When the Supreme Court issued a four-month-long temporary restraining order against the controversial Cybercrime Prevention Act last October, the unusual length of the TRO was widely interpreted as a deferential gesture. The high court wanted to spare Congress the embarrassment of a new law being declared unconstitutional, by giving it enough time to amend or revise the law’s controversial provisions.
That is certainly how the Inquirer saw it at the time. But we should have known better, because it has become obvious that escaping the specter of embarrassment does not rank high on Congress’ list of priorities.
The lack of action on the part of Congress has forced the Supreme Court’s hand. It conducted two lengthy rounds of oral arguments in the last three weeks, and on Tuesday, in the clearest sign that the cybercrime law is in trouble, it extended the TRO indefinitely. “The temporary restraining order in the cybercrime case is extended until further orders from the court,” the tribunal’s information office announced through a text message.
We join the many who welcome the extension of the TRO; we realize, together with other free speech advocates and critics of sweeping government powers online, that until the patently unconstitutional law is struck down, we cannot rest or take victory for granted. But we do recognize that the indefinite extension of the restraining order has already had an immediate impact. None of the law’s provisions, including the absurd and unthinking application of antiquated libel laws to online content, can be used to harass online users.
The so-called “chilling effect” on online speech and Internet user habits remains a potential, not an actual, threat. (Still, in a ruling dated Dec. 28, 2012, the Court of Appeals upheld a decision by the Marikina Regional Trial Court to proceed with a libel case and the issuance of arrest warrants on a minor and five other persons for supposed defamatory posts on a social networking site.)
Extrapolating court rulings from oral arguments is always a tricky undertaking. It is possible to view the justices’ demeanor during the oral arguments on the cybercrime law, however, as a kind of role-playing conducted in public; they wanted to place themselves in the lawmakers’ shoes.

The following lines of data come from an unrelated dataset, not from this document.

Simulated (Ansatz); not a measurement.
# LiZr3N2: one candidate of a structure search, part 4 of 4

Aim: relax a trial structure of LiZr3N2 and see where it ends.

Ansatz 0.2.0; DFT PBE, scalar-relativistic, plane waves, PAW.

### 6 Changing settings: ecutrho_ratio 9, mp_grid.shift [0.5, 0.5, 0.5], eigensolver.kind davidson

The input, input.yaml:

In the first round, at least two justices launched inquiries with disquieting implications. The questions they raised during the second round, however, together with those raised by other justices, suggest that the high court as a whole was bending over backward to think like the legislators who produced the law. As more than one of them said, they want to save the law as much as they can.
But what, really, is there to save? Solicitor General Francis Jardeleza is on record as saying that one of the main and most controversial provisions, the so-called takedown clause that allows the Department of Justice to “take down” websites it deems problematic, is unconstitutional. And this is the part of the law that benefited from considerable preparation!
Other unconstitutional provisions, such as the unthinking extension of the antiquated provisions on libel in the Revised Penal Code to “cyberspace” and the alarming increase in the penalties for cyber-libel, were rushed, as even a cursory reading of the legislative journals will readily prove. Is it any surprise that the law’s real-world consequences are so cavalier, so casually cruel?
The Senate’s manifest lack of due diligence means, for example, that a person logged on to Facebook who “Likes” a possibly libelous post on that social networking site is also liable for cyber-libel—an interpretation of the law with which Jardeleza himself agreed during the oral arguments. And if convicted, that person will be meted a penalty one degree higher than a person convicted of committing libel through the old-fashioned way.
The rank unfairness of it all explains the widespread revulsion that met the law when President Aquino signed it in September.
If the prospect of embarrassment did not move Congress, perhaps opportunity will. We hope the Supreme Court will give the members of the incoming Congress a chance to craft a much better law, by ruling that the cybercrime law is unconstitutional, and taking it down for good.